Patchwork linux-user: bigger default stack

login
register
mail settings
Submitter Riku Voipio
Date March 3, 2011, 3:37 p.m.
Message ID <20110303153737.GA23633@afflict.kos.to>
Download mbox | patch
Permalink /patch/85294/
State New
Headers show

Comments

Riku Voipio - March 3, 2011, 3:37 p.m.
PTHREAD_STACK_MIN (16KB) is somewhat inadequate for a new stack. follow
the pthread_create defaults, ie setting to RLIMIT_STACK or if unlimited
to 2MB.

Signed-off-by: Riku Voipio <riku.voipio@nokia.com>
---
 linux-user/syscall.c |   28 +++++++++++++++++++++-------
 1 files changed, 21 insertions(+), 7 deletions(-)
Nathan Froyd - March 3, 2011, 3:46 p.m.
On Thu, Mar 03, 2011 at 05:37:37PM +0200, Riku Voipio wrote:
> PTHREAD_STACK_MIN (16KB) is somewhat inadequate for a new stack. follow
> the pthread_create defaults, ie setting to RLIMIT_STACK or if unlimited
> to 2MB.

For what sort oof cases is it inadequate?  This stack is just for QEMU's
usage and QEMU shouldn't be using very much.  The target thread could
use quite a bit of course, but that's handled elsewhere.

-Nathan
Peter Maydell - March 3, 2011, 4:01 p.m.
On 3 March 2011 15:46, Nathan Froyd <froydnj@codesourcery.com> wrote:
> On Thu, Mar 03, 2011 at 05:37:37PM +0200, Riku Voipio wrote:
>> PTHREAD_STACK_MIN (16KB) is somewhat inadequate for a new stack. follow
>> the pthread_create defaults, ie setting to RLIMIT_STACK or if unlimited
>> to 2MB.
>
> For what sort oof cases is it inadequate?  This stack is just for QEMU's
> usage and QEMU shouldn't be using very much.  The target thread could
> use quite a bit of course, but that's handled elsewhere.

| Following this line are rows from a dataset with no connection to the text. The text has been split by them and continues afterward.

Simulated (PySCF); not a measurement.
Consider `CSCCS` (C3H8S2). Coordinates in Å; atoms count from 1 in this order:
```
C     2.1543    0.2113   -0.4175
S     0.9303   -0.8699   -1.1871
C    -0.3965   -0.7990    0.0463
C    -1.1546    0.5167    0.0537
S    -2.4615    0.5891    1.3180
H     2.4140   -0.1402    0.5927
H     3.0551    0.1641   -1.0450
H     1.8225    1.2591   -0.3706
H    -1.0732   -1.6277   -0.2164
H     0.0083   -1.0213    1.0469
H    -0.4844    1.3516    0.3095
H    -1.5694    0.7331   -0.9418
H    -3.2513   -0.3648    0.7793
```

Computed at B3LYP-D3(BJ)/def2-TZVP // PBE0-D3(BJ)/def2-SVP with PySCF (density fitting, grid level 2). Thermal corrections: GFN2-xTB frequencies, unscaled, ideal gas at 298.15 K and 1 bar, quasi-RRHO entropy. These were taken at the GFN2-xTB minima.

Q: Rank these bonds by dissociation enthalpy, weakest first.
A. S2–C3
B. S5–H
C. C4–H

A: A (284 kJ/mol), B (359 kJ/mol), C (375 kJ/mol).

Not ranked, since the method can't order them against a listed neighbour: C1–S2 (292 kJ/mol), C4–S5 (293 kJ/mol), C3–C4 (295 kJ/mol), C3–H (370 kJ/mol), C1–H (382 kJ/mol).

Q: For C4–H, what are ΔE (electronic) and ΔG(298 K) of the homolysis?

Maybe it's the fault of the alloca() usage in linux-user/syscalls.c?
Some of the syscall emulations do alloca(some size determined by the
target binary)...

-- PMM
Riku Voipio - March 3, 2011, 4:15 p.m.
On Thu, Mar 03, 2011 at 07:46:27AM -0800, Nathan Froyd wrote:
> On Thu, Mar 03, 2011 at 05:37:37PM +0200, Riku Voipio wrote:
> > PTHREAD_STACK_MIN (16KB) is somewhat inadequate for a new stack. follow
> > the pthread_create defaults, ie setting to RLIMIT_STACK or if unlimited
> > to 2MB.
 
> For what sort oof cases is it inadequate?  This stack is just for QEMU's
> usage and QEMU shouldn't be using very much.  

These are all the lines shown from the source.